I am going to see my lawyer
John Golden has been very good at starting interesting discussions/debates on LinkedIn. One of his recent topics is: 360 degree assessments – are you aware of any lawsuits in the past against an organization for using them for personnel decisions (including using them for promotions, compensation, etc.)? I have been searching for an answer to that question for a long time as well, and, so far, no one has been able to come up with a citation in the LinkedIn exchange.
Since no one has been able to adequately answer John’s question (including me), the discussion quickly evolved into other topics. The first of which is the seemingly eternal debate over the proper use of 360 data, usually described as “development only vs. appraisal (or decision making).” I am going to put that topic “on hold” for my next blog, “There is no such thing as ‘development only.’”
Another major theme that emerged was that of the “validity” of 360 feedback, and that is what I would like to focus on here. Let me note here that I have considerable experience with the “I” side of I/O Psychology, with responsibility for selection systems at two major companies. I also have considerable experience in the design and delivery of assessment centers. I consider 360 feedback as being a form of assessment, and the notion of “validity” (and associated measurement issues) is always on my mind. (As always, that doesn’t mean I am always right.)
So what is “validity?” If we go back a ways, we see definitions like this:
“… a measuring instrument is valid if it does what it is intended to do.” (Nunnally, 1978)
This traditional emphasis on the “instrument” has been a central premise in I/O Psychology and part of the “I” tradition in assessment. It is only natural that practitioners with that background would be drawn to the instrument as the means to define and determine the validity of data used to make decisions.
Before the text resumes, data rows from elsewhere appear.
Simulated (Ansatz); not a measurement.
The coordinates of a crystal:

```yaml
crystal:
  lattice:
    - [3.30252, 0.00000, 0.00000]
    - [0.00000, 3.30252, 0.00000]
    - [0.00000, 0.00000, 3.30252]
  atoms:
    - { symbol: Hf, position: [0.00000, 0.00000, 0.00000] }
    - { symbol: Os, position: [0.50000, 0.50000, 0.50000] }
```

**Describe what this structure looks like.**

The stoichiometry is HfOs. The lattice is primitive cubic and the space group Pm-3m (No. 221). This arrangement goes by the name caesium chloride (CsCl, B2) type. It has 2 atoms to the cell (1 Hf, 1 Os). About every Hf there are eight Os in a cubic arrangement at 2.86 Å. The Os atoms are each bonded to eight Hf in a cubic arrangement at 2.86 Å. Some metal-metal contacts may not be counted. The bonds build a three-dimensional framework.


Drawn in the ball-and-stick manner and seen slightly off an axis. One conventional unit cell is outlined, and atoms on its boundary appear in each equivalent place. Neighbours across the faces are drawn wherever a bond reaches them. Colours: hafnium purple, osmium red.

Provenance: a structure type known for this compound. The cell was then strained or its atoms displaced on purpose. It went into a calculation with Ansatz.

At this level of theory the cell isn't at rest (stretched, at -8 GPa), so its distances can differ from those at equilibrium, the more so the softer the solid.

When we consider the universe of assessments that are used in the realm of talent management, 360 Feedback is much more similar to assessment centers than other assessments that use instruments that are commonly validated (e.g., skill inventories, personality tests, biodata inventories). One of the major common elements of assessment centers and 360 processes is that the data is not generated by the focal person but by others. This creates a totally different requirement for establishing validity.
There are also significant differences between 360’s and assessment centers. The core methodology in assessment centers is the simulation where an “instrument” is not used in the same sense as a 360. (Assessment centers may use instruments to supplement the simulation data.) So 360’s require the symbiotic effectiveness of an instrument (questionnaire) and the user (rater).
As for raters, in assessment centers have the advantages of trained, committed raters (often psychologists) in a controlled setting. 360’s, unfortunately, rarely have many, if any, of those features. This is a major opportunity area for 360’s to improve the capabilities of raters.
Some of us would, therefore, contend that a definition of “validity” in the context of 360’s has to go far beyond the focus on the instrument and consider a systems view. In Bracken, Timmreck, Fleenor and Summers (2001), we propose this definition:
Sustained, observed improvement in behaviors valued by the organization.
I also plan to have a blog on, “Is your 360 valid?” at a later date.
Given that background, I have taken the liberty to excise a few quotes (in italics) from Golden’s LinkedIn discussion, and will offer some observations. (I will leave them unattributed, but they are not anonymous in LinkedIn if you are that interested in the source.)
“I have seen very few organizations that have actually spent the time and money to do a thorough job analysis and then derive the competencies that are aligned with performance in their organization.”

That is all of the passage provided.